The latest official figures published by the Central Statistics Office reveal that the percentage of daily Irish speakers has dropped nationally, falling by more than 2 per cent since 2016.
The overall number of daily speakers of Irish outside the education system nationally numbered 71,968 in 2022, which is a fall of 1,835 on the 2016 figure of 73,803.
This represents the second consecutive drop in the numbers of daily Irish speakers recorded in the census.
The total number of people who could speak Irish in April 2016 was 1,761,420, representing 39.8 per cent of the population, a decrease of 13,017 on the 2011 figure of 1,774,437.
The latest census data does, however, show an increase of over 6 per cent in the number of people indicating an ability to speak Irish – reaching 1,873,997 in 2022 from the 1,761,420 individuals who indicated an ability to speak Irish in 2016.
Those indicating an ability to speak Irish represent 40.4 per cent of Ireland’s population aged 3 years and older, and is a slight increase from the 39.8 per cent of the overall population who indicated an ability to speak Irish in 2016.
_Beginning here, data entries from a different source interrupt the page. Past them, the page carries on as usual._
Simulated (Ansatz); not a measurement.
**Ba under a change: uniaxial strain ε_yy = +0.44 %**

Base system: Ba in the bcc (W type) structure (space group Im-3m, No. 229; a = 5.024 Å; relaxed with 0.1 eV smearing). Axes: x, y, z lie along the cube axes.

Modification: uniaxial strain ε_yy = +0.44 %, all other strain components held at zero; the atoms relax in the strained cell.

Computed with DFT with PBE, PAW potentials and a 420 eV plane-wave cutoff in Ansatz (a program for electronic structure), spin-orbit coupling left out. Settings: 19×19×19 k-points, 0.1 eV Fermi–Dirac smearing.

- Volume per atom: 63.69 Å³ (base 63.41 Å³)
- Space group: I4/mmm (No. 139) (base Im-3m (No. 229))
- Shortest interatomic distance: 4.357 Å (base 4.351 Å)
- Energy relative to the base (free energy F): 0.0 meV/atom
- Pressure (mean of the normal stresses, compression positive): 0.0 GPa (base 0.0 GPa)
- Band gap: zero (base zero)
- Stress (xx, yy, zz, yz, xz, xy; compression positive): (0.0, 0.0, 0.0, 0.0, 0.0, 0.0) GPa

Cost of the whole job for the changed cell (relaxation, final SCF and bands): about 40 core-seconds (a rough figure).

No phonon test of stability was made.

Of those who reported they speak Irish, 623,961 people reported speaking it on a daily basis, both within and outside the education system.
In a first for the CSO, data was gathered in 2022 on the level of ability in Irish.
Activists campaigning for greater use in the public sphere of the Irish language will be bolstered by results that show 42 per cent of people report a good level of ability in Irish and a higher level of proficiency among a younger cohort.
Of the 1,873,997 Irish speakers, 10 per cent said they spoke the language “very well”, with a further “32 per cent” reporting that they can speak it “well”.
The data shows 63 per cent of people aged between 15 and 19 who spoke Irish reported that they spoke it either “very well” or “well”.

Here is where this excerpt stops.